“In a land where anything is possible, no imagination is too big for our dream factory.  Not even yours.” This is the claim made by House of Stray Cats in the description of their latest children’s show The Dream Factory. Despite an array of structural flaws and lapses in consideration, this creative family performance delivers on this promise, conjuring through puppetry and song an abstract dream-like world full of colour and spectacle.

As the audience of children and parents enter the studio theatre, they are confronted by a bedroom scene composed of delicate white furniture, and the puppet – Sophie – already laying peacefully on her bed. The Dream Factory follows the story of Sophie as she tries to battle her frequent insomnia by imagining phantasmagorical dreams, inviting the audience to join her on a journey of surreal discovery. Sophie is manipulated throughout the performance by three aloof female actors dressed in flannel pyjamas, and for the most part, the control they exert over the several puppets in the show is intricately intelligent and entertaining. The way in which they influence the puppets to move is extremely realistic and comparable to human body language. However, when Sophie reduces in size and becomes a miniscule version of herself (a plot twist that is never explained, prompting one young audience member to ask repeatedly “but Daddy, why is she small now?”) the puppeteers struggle to maintain the same level of dexterity in their subject’s movement language. Furthermore the appearance of “mini Sophie” is problematic, as it is difficult for her to be seen by many of the audience, especially when she is surrounded by two/three manipulators.

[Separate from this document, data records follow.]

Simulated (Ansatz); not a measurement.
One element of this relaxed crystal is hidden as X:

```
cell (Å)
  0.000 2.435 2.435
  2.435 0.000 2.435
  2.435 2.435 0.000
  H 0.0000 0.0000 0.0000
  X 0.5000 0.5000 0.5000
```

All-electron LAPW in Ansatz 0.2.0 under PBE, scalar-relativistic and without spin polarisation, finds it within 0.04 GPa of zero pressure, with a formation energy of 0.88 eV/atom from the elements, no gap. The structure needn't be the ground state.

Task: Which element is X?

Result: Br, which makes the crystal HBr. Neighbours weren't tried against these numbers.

The chronology of the show follows a simple pattern; Sophie experiences various different dream states in which she meets a melange of surreal puppet characters.  She encounters an oversized spider and tightrope walks across her web; she comes across a baby elephant that continually blows his trunk at the audience, and also swims effortlessly through the air with a shoal of mesmerizing rainbow fish. Whilst these scenes are effective in isolation, and perfectly capture the imagination of the children present, the transitions between them are unclear and incoherent which can also be said for the overall storyline. Halfway through the show a motif is introduced that her dreams are emerging from bottles hidden in her bedroom shelves – which would have been more effective if it had been maintained from the beginning of the performance. One is led to believe that the main spectacle of The Dream Factory lies in the beauty of the puppets themselves, instead of the story they are conveying.

Despite the structural flaws outlined, it is undeniable that The Dream Factory is an engaging performance to introduce children to theatre. House of Stray Cats have considered various methods of engaging the younger audience, including handing out flowers (though it seems unfair to request these back from children who have become quite attached to their pink and white roses), floating fish above the audience’s heads and throwing pom-poms across the seating area. However, the claim that this is a “multisensory” performance seems a little overreaching, when your sense of touch is only engaged by a woollen ball bouncing off your head.

“Use your imagination” one father kept urging his child, an instruction that effectively summarises this performance – if you are willing to match the performer’s images with your own creative faculties; you are in for an enjoyable afternoon of entertainment.

The Dream Factory is playing The Little Angel Theatre until September 18.